Saturday, August 20, 2011

Building a Better GM

Bedoo threw down the gauntlet by saying “something I'd like to see more bloggers discuss is their successful table techniques that translate into good games"

Ckutalik codified this with these 3 questions:

  1. Name three “ best practices” you possess as a GM. What techniques do you think you excel at?
  2. What makes those techniques work? Why do they “pop”?
  3. How do you do it? What are the tricks you use? What replicable, nuts-and-bolts tips can you share?
1. Be prepared. I’m not talking about knowing the rules, or having read through the module you’re going to run, that’s a given. I’m talking about being ready for when things go wrong. For example in my last session the players managed to take out a dragon in 2 rounds, making what should have been the big tense fight of the night into something that was at once awesome, and yet a bit of a let down. “Dragon” is half the name of the game! It shouldn’t be a 2 round encounter. Just... no!

But it happened.

We moved on, and they still got a big boss fight before we wrapped up for the night. Because of they way things went earlier I had an encounter that they skipped that I tweaked on the fly to beef it up a bit, and I dropped on them. It was everything the dragon encounter could have been.

Things are not going to go according to plan. Be prepared, mentally, to go with it.

2. Ham it up. This is Dungeons and Dragons, not Lord of the Rings. You are not a professional actor or writer of works of literary genius, you are a DM. Use funny voices, odd speech patterns, hats, props, and your hands. You don’t have to be (or even just look) crazy, but put some life into it. It’ll get your pulse going, which will get you more into the game. This will spread to your players, even if they don’t get in on the act. My players are almost pure 3rd person when it comes to their characters, but I can tell they respond better when I get into it.

3. Provide options and back doors. This goes back to point 1 - Your players are not following a script, and they especially aren’t following your script! Be sure that if you give them a situation that they can get into, they you give them a way out. I’m not talking about a free pass, but if you stick them in a room without any doors, windows, or anything else, no one is going to have any fun. Give them a door, but make it cost whoever opens it. If they’ve been stupid, maybe it costs a hand. Who’s going to sacrifice a hand to let everyone out?

This ties in nicely with the Alexandrian's Three Clue Rule as well as the "Yes and/but" technique.

This might come as a shock, but August's RPG Blog Carnival topic is Animals and it's being hosted here at the Tower of the Archmage! How can you get involved? Easy! Write a post about animals, anything about animals, and then share the link!
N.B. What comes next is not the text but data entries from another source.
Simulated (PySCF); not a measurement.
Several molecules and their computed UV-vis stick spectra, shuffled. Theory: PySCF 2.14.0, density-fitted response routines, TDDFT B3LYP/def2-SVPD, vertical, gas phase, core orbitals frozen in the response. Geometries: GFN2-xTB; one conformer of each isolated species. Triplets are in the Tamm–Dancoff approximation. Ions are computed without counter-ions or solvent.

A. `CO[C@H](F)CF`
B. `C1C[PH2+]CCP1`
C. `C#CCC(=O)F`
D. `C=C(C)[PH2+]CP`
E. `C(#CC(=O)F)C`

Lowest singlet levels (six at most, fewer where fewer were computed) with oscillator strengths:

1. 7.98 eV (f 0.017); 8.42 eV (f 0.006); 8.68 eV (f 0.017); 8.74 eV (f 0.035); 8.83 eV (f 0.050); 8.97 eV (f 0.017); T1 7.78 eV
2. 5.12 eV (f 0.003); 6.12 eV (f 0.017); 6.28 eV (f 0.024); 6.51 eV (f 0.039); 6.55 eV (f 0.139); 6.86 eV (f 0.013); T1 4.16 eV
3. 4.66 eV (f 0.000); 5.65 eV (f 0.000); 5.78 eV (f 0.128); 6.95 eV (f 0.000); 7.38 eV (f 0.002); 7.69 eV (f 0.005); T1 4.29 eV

  1. Your Point 3. ties into Justin's _Three Clue Rule_, but also (with a little more prep) works well with his Node-Based Design essay ( I'm a fan of both and apply (and extend, I think) them in my campaign setting design series at

  2. Keith - I'd forgotten about the node based design, thanks for the reminder. very cool design series... I've only just started reading it, but I like it so far.